The alarm went off at 4am. I felt sick. Not just the normal “sick with nerves before a race”. It was a nauseous feeling, a feeling that something wasn’t completely right with the body.
I wondered if I should even get up and get the bus to the starting line. You shouldn’t race if you don’t feel well, should you? But then again, I had paid the 88 Euro entry fee. I had paid for a full tank of petrol and two nights’ accommodation down in Westport. Not to mention all the training I had put in over the months, as well as the new puncture proof tyres I had recently purchased.
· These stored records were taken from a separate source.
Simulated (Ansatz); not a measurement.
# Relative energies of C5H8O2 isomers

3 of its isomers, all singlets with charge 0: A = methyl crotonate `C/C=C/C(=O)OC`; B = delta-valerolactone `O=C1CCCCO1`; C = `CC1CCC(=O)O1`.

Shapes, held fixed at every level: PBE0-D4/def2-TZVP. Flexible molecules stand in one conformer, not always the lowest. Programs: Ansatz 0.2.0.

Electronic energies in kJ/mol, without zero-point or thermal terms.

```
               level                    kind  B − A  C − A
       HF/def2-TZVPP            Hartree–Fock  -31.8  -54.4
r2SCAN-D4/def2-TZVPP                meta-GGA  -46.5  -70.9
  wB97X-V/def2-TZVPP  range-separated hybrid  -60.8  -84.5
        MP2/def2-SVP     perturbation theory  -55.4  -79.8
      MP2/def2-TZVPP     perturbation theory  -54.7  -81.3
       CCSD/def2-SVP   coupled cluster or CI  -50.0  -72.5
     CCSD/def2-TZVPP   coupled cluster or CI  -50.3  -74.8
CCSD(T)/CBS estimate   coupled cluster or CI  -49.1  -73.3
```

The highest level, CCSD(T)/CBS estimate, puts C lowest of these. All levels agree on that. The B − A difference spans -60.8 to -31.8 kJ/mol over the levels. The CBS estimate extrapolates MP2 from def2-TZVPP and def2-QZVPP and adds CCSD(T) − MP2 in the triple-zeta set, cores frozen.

So I hauled myself out from under the covers and put on my racing gear. I figured if I got moving I’d feel a lot better. By the time I had settled myself on the 5am bus for the hour’s journey to the start, things had definitely improved. The banana cake was settling in my stomach and my headache was nearly gone. So I lumped myself in together with the 200 other athletes that had signed up for the elite wave start of the 68km adventure race known as Gaelforce West.
On arriving at Connemara’s Glassilaun beach, the dawn had come and the weather had brightened up. A total of 1,400 other competitors were to depart from this beach at 30 minute intervals that day, with ourselves first off at 6.30am.
The form guide had pitched me against Emma Donlon for the podium spots. Emma had won the Dingle Adventure Race back in June, where I came in second. But now we were on her territory, at a race she had won twice before, whilst this was my first time on the course. And we were no sooner started on the opening 13km run than Emma made her mark and sprinted off ahead. I knew my race plan and my pace, and decided to let her go.
I arrived at the kayak stage across Killary Harbour after 66 minutes, with Emma nowhere in sight. And during that 1km kayak section, my stomach decided to go south. I got off the boat feeling nauseous and immediately abandoned my race plan. My aim now was to go at a speed where I felt okay and where I could finish the race.
On the bike, 20 minutes later, I drunk heavily from my water bottles, my first drink whilst on the course. The liquid provided some relief. That, and drafting the occasional male who whizzed past me on their bike. I tried to keep up with these male cyclists for longer, but every time I pushed, my stomach immediately rebelled. So I resolved to keep pedaling at my own pace, finally reaching the bottom of Croagh Patrick after 90 minutes.
“She’s 10 minutes ahead of you”, a spectator called out at the start of this mountain run section. Given the 4.5km distance, I knew it was too much time to make up over such a short space. So I decided just to plod on, hiking quickly up the bog and on to the steep rocky path. Nearing the summit, I saw my friend Paul hurtling down the mountainside. “Emma’s just ahead of you. Probably a 3 minute gap”, he shouted. I looked up and couldn’t believe it. Emma’s back was coming into sight.
We hit the summit together. We were both looking worse for wear. But with so little left in the race, I knew I had to high tail it out of there. I dibbed in and jumped down the descent, getting to the base in just over 13 minutes, with Emma yet to make it down. I scrambled for my wheels, knowing there was only a 10.5km bike and a 1.5km run left in the race. The bike section was over steep rough ground, known to have punctured many a leader in this race. I carried my bike carefully over this part, then pushed as hard as I could on the road all the way back to Westport.
Dumping my bike on the quays, I ran the last section of the course through Westport House woods, dying to see the finishing strait. Finally I heard the announcer on his microphone, saw the crowds, and knew I was safely home. I crossed the line in 4 hours 22 minutes, with Emma arriving in 5 minutes later.
It was definitely a good decision to get out of bed that morning.
Results can be found here.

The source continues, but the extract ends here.